Problem

Although data parallel is used in MXNet, its performance is not good enough for the operators with low computation on the inference, especially for the small batchsize. This phenomena widely exists in many popular models, such as googlenet, wide&deep and inception V3. For example in the wide deep model, 26 embedding OPs are executed in sequence and each one only consumes very little computing resource. So, the model level performance is sub-optimal since the long execution path in the low-parallelism operators.

Goals/Usecases

The primary goal is to improve the inefficient OPs performance by paralleling them in OP level. Any OP comes to/from one OP can be paralleled if it can benefit from high level parallel.
Another goal is that this modification should be transparent to users and should not change existing scripts, models. Active one environment variable will make it works no matter on CPU, GPU etc.
All we need to do is adding a pass for current backend.

Proposed Approach

Figure 1. Example for parallel embedding

Take our wide deep model for example, after split, data flow is divided to 26 and each of them will be handled by single embedding OP. In ordinary process, these 26 embedding OPs will be executed one by one when running inference, and data parallel will be used in its kernel function. Now we replace the 26 OPS using one parallel OP which can handle inference in OP level parallel.

Figure 2. Flowchart for subgraph replace.

Flowchart as Fig.2 shows.

Read current Node
Find parallel structure like Fig. 1 based on current subgraph. We customize SgParallelOpSelector Class inherits SubgraphSelector to do it. If return No, go to step 3. If yes, that is to say find the parallel structure, go to step 4.
Get Next Node and go to step 1.
Filter is used to check whether the finding parallel structure meet some conditions. For example, the paralleled Node number >= threshold or the OP is thread safe or OPs to be paralleled will cause performance drop based on the parameters we got. These conditions parameters can be set by users. If filter fails, return to step 3; else go to step 5.
Replace current selected structure with one Parallel Node, and connect it input/output well based on SgParallelOpProperty Class inherits SubgraphProperty. Then go to step 6.
Check if current Node is the last Node. If so, end and exit. Else, go to step 3.

We implement paralle_op based on subgraph API. The main body of parallel op forward function is accelerate by OMP multithread as Figure3. This means origin OP forward function should be thread safe. As mentioned in step 4, OP whitelist is used to check if OP support thread safe. And whitelist can be add/remove in future by setting environment variables.

Figure 3. Main body of parallel OP forward.

To get the best performance, we need to support nested OMP and fine tune the parameters. In current version, we just simplify it by disable nested OMP. Environment variable may be added to support fine tune the performance in future release.

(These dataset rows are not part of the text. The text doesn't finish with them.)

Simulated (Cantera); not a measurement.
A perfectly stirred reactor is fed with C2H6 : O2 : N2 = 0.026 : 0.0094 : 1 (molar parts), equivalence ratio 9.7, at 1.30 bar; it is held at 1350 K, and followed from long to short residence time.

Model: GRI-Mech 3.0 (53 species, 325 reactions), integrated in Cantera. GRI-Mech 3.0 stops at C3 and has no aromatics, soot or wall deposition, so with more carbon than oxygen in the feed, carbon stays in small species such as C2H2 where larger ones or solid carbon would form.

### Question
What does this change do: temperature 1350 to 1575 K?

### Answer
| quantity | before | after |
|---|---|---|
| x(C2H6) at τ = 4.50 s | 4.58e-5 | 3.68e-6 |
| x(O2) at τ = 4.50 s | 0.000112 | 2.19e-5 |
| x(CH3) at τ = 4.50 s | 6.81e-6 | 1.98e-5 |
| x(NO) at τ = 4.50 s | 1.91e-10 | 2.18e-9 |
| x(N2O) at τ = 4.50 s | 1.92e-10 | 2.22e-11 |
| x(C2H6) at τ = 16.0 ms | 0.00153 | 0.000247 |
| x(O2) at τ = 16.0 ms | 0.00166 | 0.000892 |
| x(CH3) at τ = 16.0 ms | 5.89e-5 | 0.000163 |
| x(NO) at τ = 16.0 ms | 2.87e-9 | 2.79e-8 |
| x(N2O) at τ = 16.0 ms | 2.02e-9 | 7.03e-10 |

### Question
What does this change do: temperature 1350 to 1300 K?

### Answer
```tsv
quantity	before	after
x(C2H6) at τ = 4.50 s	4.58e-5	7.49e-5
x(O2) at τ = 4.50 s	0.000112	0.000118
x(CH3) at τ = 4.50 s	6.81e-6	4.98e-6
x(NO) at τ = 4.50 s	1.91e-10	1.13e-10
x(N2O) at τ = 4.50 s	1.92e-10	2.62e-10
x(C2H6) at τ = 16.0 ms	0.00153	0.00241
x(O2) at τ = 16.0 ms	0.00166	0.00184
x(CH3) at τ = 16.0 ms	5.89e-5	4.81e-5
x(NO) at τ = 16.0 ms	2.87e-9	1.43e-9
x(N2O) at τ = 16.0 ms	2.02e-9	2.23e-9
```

This method is different from setting environment MXNET_CPU_WORKER_NTHREADS. Using our method, we just do parallelism for special OP, while MXNET_CPU_WORKER_NTHREADS is for all OPs.

Addition of New APIs

No new APIs were added or modified.

Backward compatibility

We add a pass for backend, which have no backward compatibility issue when deactivate. When inactive, we may consider the compatibility for different passes

Performance

In wide and deep model, we replace 26 embedding Ops with one parallel_op as Fig. 1. When we do inference on SKX-8180 1 socket with batch size 1 and OMP thread 28, performance as Table 1 shows. Parallel OP has a 3.7X speedup .

OP	Time cost(ms)
embedding	51240.051
SgParallel_op	13763.959

Table1 performance for Embedding and SgParallel_OP

MKLDNN OPs will be supported since version1.0 that will make Intel MKL-DNN primitives stateless and thread safe: the same primitive can be executed in multiple independent threads as long as different threads use different scratchpads. So we can accelerate more models such inception and googlenet.

Test Plan

Tests need to cover 2 parts. First one is the graph conversion test. We need to ensure that:

Step	Criterion
1	All OPs are partitioned into one or more subgraphs according to executing mode.
2	Desired patterns can be captured and desired paralleled OPs will be created.

Another one is the unit test for OPs in parallel OP whitelist. All these OPs should be thread-safe. The test should cover all supported OPs and make sure they can provide the accurate result.